You’re Only Old Once
I’ve always joked about how I’ll run the Boston Marathon someday … like, when I’m 80, and I only need to run a 5:25:00 to get in. I figure, by then, I’ll be retired, done rearing children and have oodles of time to really really train for a marathon. Makes perfect sense, right?
Well, before you laugh, consider Fauja Singh, who ran April’s London Marathon at the ripe old age of 101. That’s triple digits, folks.
I find this guy awesomely inspirational on a number of levels. First of all, I’ve always been humbled by my elders, and I hope I’m still kickin’ it for weekly runs when I’m bouncing grandkids on my runner’s knees. Those old birds always look fit and happy and wise and prophetic, and dammit, I want to grow old like that.

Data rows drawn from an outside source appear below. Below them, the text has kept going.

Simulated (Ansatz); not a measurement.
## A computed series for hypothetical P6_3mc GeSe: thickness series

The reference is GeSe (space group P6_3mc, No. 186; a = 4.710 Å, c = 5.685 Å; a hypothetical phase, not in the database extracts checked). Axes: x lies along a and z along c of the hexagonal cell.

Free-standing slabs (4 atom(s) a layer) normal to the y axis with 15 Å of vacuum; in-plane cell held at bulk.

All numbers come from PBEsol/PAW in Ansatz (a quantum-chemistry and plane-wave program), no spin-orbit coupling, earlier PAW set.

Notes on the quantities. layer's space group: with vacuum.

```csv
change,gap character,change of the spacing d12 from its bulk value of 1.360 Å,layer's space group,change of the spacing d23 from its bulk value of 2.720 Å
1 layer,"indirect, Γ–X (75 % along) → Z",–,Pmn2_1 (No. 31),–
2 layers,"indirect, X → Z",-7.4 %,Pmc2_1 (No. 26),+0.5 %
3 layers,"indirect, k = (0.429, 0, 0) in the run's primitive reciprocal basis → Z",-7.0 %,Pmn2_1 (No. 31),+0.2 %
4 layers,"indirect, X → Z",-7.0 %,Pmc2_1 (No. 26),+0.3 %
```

Secondly, Singh ran a marathon in 6:54 when he was 89, and then ran a 5:40 when he was 92. That’s over an hour of improvement! So if you think you’ve already surpassed your glory days, think again. Running defies research about the capabilities of the human body and for years has left scientists scratching their heads. Know that no matter how old you get, the spirit is always willing.
And for all of you out there who think you’ve missed the boat to pick up running as a habit (whether you think you’re too old, too fat, not athletic enough — whatever), look again to our centenarian friend, who started running at age 86.
“I’m proof that anyone can run a marathon,” he said. “I might be old, but look at all the people with disabilities who do it. It’s difficult, but it’s only those who haven’t run one who say they can’t do it.”